Wednesday, September 5, 2012

One of those IMPORTANT "Race in America" Blogs

I felt inspired to write, this morning. Something was nagging at me at 4:45 am and I haven't gotten much sleep since. Last night, I got to hear the First Lady of the United States, Michelle Obama, speak at the DNC in Charlotte, NC. No, I wasn't there, we listened on the app. I also followed responses from those on Twitter and it made me so emotional.

It fills me with so much joy that our First Lady is seen as such a classy woman. From either side of the political radar, she seems to be respected. What fills my heart more is that she LOOKS LIKE ME and she gets that response.

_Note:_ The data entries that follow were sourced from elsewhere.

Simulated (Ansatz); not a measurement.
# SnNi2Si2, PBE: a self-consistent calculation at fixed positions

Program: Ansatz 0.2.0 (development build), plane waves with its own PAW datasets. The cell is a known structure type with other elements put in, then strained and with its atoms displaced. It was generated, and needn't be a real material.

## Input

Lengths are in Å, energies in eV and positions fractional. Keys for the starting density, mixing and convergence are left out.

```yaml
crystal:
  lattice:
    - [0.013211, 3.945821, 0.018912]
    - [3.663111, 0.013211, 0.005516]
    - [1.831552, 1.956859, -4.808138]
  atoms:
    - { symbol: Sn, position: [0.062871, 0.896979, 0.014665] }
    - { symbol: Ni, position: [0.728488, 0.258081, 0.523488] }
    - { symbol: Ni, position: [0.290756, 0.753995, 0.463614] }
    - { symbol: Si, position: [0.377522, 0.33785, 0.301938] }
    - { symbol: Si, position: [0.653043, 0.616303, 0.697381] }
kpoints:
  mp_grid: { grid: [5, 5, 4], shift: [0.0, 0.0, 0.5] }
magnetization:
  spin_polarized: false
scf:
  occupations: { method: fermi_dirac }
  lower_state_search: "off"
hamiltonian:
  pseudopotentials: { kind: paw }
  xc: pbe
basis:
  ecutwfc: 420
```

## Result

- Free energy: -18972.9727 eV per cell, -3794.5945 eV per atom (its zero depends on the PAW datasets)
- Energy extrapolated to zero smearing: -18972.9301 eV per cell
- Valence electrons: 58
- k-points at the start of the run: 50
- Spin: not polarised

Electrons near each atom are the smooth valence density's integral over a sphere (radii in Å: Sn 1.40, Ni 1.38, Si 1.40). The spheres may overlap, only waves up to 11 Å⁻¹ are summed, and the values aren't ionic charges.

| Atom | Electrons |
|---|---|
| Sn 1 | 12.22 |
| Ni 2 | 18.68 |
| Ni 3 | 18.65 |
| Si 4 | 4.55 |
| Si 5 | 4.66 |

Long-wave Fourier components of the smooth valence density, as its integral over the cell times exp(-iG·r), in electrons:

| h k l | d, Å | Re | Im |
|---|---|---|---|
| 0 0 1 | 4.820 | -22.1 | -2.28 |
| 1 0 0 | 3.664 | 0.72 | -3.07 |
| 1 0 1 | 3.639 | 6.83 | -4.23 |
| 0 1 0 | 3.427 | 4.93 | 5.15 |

It's possible that you're rolling your eyes if you're not a minority woman right now. It's possible that you're saying to yourself, "why does she have to go there with race? Thought this wasn't about race?" That's okay. If you don't want to read what I'm about to say, that's cool, move on. This isn't going to be about blaming "the man" or whatever stereotype you have in mind; so open your mind and keep reading.

For a darker-skinned black woman like myself, hearing the positivity about that woman was REFRESHING. I read from Yvette Nicole Brown's twitter (She's on "Community") a retweet that said, "Michelle Obama is out here trying to make up for VH1's entire reality show lineup." While it was written in jest, it would seem to be completely true. Those shows do absolutely nothing for debunking stereotypes about minority women.

It's tough to be in our skin sometimes.We already have to deal with looks from our hair or why our skin is so dark...or our lips...our butts, etc. We have to deal with the stereotype that we're LOUD, sensitive, volatile, RUDE, etc... we don't need several different shows to make us look worse.

Back to the First Lady:

I woke up early this morning and couldn't go back to sleep because I was thinking of what little girls like me got to see last night. Tears dropped when I started thinking about what I got to see-not much.

I think of all the magazines on the stands as a pre-teen and how most of them were filled with blonde-haired, blue-eyed girls. THIS was beauty. There were times when it was a brunette white girl. There were times when a Halle Berry appeared on a magazine. I don't think I remember seeing a Latina on the cover of a mainstream magazine until J-Lo in the late '90s.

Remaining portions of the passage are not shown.